UACN was able to sustain growth in earnings in its recently released 9M 2019 results, however, a loss of N17.5 billion arising from discontinued operations masked the sustained improvement in its operating performance. We recall that UACN initially disclosed a restructuring exercise that will result in the unbundling of UACN’s interest in UPDC on one hand and UPDC’s interest in UPDC REIT.
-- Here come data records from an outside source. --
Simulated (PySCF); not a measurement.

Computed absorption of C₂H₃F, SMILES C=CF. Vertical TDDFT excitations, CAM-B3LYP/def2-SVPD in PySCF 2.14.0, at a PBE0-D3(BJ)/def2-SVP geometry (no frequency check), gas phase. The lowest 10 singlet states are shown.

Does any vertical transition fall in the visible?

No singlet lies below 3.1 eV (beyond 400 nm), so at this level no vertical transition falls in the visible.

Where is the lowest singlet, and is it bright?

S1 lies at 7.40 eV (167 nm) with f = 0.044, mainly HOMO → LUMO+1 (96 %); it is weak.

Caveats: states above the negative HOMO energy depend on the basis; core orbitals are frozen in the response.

As at H1 2019, UACN held a 64.2% stake in UPDC while UPDC controlled 61.5% of UPDC REIT. Accordingly, post-restructuring, there will be three separate entities namely; UACN, UPDC and UPDC REIT. Based on our discussion with management, the 9M 2019 financial report reflects the accounting entries and adjustments based on the unbundling exercise.
UACN’s Revenue grew 13% y/y to N60.5 billion (annualised; N80.7bn), tracking our FY 2019 estimate of N80.9 billion. The growth in Revenue was on the back of higher Revenue from its Animal Feeds (+20% y/y accounting for 58% of group Revenue). We note that the Group Revenue excluded Revenue from the Real estate business (UPDC) following the classification of UPDC as discontinued operations.
Pre-tax Profit grew strongly, up 31% y/y to N6.6 billion in 9M 2019 (annualised N8.7bn), well above our FY 2019 estimate of N7.4 billion. The better than expected growth in Pre-tax Profit was driven by the sustained recovery in the Animal feeds segment and a growth of 88% y/y in the Other Operating Income line, which was buoyed by Profit on sales of Investment property (N631 million in 9M 2019 vs 12m in 9M 2018).
On a quarterly basis, Revenue declined marginally, down 2% q/q to N20.4 billion, driven largely by weaker Revenue from Animal Feeds (down 2% q/q). Pre-tax Profit, however, grew 11% q/q to N2.1 billion in Q3 2019, solely due to the 6.8 times increase in the Other Operating income line (N1 billion in Q3 vs N134million in Q2).
EBITDA grew 18% y/y but declined 39% q/q to N4.9bn and N1.1 billion respectively. The y/y growth in EBITDA was buoyed by the growth in Revenue, which offset the rise in Cost of Sales (+12% y/y) and Operating Expenses (+11% y/y). The sharp decline in Q3 EBITDA (down 39%) was due to the weak Revenue (down 2% q/q) and an 18% q/q increase in Operating Expenses. Consequently, EBITDA margin strengthened to 8.2% in 9M 2019 (9M 2018; 7.8%) but moderated to 5.6% in Q3 2019 (Q2 2019; 9.0%).
We observed the marked decline in gross debt of the Group (down 80% YTD to N4.8bn in 9M 2019 from N24.2bn in FY 2018)- This was driven by the exclusion of debts belonging to UPDC in the Group financials following the de-recognition of UPDC in Q3. Consequently, the Group reported a Finance Cost of N292 million in 9M 2019 (Post-derecognition of UPDC) compared to N1.8bn in H1 2019 (Pre-derecognition of UPDC).
Pre-tax profit grew 31% y/y and 11% q/q to N6.6 billion and N2.1 billion respectively. Following the classification of UPDC as Discontinued Operations, the Group had to consolidate a loss of N17.5 billion being loss after tax on discontinued operations. Accordingly, this wiped off the Profit after tax of N4.7 billion from continuing operations, leading to a Net loss of N12.7 billion in 9M 2019.
We recall that UPDC REIT was listed in June 2013 on the Nigerian Stock Exchange (NSE) at a unit price of N10.00 with outstanding shares of 2.67 billion. As at 31 October 2019, the market value had declined to N4.90, indicating a N13.61 billion decline in market value since listing. Upon unbundling, UPDC will have to book a mark to market loss, being the difference between the carrying value of the investment (classified as an Investment in Associate) and the market value. As at H1 2019, the carrying value of UPDC REIT in the books of UPDC stood at N20.6 billion. Based on the financial report published by UACN, UPDC took a mark to market loss of N12.6 billion which was eventually consolidated as part of the loss from discontinued operations.
We have a target price of N10.3/s for UACN with a BUY recommendation (current price; N6.50). Our estimates are under review.